I prepare a text -“The Text” - the one
that won´t have my voice. Instead, it will have the
voice of an acute Anglo-Saxon tone, as James Elkins says, the language of
History; The language that in my intent to succeed in America, trips and is
misunderstood, filled with binary senses. The language that I use sounds like a
claim, a sham, pronouncing its bass tones that sometimes manifest so sharply. I
look at my listeners, moving their lips as a gesture to try to understand. Even
so, English tones are full of experiences.
The
task, in finding the beauty between the difference, between that space where
nothing seems to exist, where otherness leaves something in the middle among
the misunderstanding and the new meaning, between the desire to say and the
silence that interprets the sound, between the space of a seat. Between the
space of two languages that cannot talk about the same, there is the place
where I find liberation, between what cannot be said, and what is said. The
difference, like a liberating act of beauty, creates another language -far from
the mother's house, or books- the one that requires more development before
jumping to the next screen. Giusseppe Patela says, in his essay Resistance As
(Art of) Difference " A strategic idea of beauty, thought of as an experience
of opposites and challenge." The challenge of standing in the difference
itself, where there is a third opportunity that emerges. The difference I also
imagine as the vigil of Borges, the opportunity to be between awake and asleep.

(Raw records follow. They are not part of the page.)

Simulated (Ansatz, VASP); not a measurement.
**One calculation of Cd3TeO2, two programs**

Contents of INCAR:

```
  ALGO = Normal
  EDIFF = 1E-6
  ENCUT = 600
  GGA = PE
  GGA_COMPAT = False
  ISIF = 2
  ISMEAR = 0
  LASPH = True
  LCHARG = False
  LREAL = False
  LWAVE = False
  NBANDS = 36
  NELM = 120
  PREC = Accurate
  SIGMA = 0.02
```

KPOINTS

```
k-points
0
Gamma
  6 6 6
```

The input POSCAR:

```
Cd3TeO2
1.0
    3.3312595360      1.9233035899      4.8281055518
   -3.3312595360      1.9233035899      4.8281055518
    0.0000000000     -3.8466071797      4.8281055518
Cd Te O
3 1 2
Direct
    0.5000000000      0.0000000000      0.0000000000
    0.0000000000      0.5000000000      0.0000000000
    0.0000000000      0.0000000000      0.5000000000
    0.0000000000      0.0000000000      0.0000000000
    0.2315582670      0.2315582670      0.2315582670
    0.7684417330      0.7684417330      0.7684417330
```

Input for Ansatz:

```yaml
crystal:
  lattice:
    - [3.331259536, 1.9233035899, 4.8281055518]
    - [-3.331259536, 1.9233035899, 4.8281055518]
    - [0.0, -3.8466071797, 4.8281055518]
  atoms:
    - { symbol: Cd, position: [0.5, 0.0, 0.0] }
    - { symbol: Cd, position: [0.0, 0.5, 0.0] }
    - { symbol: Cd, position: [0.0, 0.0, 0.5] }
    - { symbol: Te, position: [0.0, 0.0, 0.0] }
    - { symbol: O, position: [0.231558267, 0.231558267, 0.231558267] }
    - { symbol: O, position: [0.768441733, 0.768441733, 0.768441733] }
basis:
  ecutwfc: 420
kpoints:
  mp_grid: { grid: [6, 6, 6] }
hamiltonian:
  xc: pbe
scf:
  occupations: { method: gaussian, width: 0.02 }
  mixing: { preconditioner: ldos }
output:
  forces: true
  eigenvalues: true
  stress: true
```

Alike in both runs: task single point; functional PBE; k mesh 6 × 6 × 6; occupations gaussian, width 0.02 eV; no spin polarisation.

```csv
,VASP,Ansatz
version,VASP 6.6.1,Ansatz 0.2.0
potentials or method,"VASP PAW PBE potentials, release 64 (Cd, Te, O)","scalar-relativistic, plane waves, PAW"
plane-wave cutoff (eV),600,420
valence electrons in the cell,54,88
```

I imagine the dream as a state of beauty that is in the middle. It may be this
third state, where no expected experiences happen, that links the night to fullness.
Interlude
- temporary amusement or source of
entertainment that contrasts with what goes before or after:
Today
when I dream in English, I want to dream that I'm awake and in class, where I
wrote a line with the present experiences, where I speak the German of Tina,
the English of Michael, and the Spanish of Carlos, and I move my hands with the
grace of Joseph. I want to dream, dream that you respond in Mediterranean and
Latin words from a place in Imperia, telling me about the many walks that I
missed.
Beauty
as the third experience between sleep and vigil may be the transformation to
the absolute absence of pain.
Note:
Beauty
is when two friends share in each other the acuteness and detail I see in each
one and make me part of every distant moment of thought.
The
images make me share wanderings in full markets, full of daisies, sunflowers
and tuberose, the ride in the subway with flowers, on a Thursday farewell
before the trip. They remember you with a glass of "mezcal de amores,"
mezcal of love, and they ask when you can go for a walk with them.
I
want to think of the first time I had an encounter with history, walking at the
age of seven, accompanying my grandmother to the market through Popotla, one of
the oldest parts of Mexico City, which houses the "Tree of the sad Night, an
[ahuehuete] from [āhuēhuētl] - the Moctezuma Cypres,
which means "Old water tree" or "Tree that never ages."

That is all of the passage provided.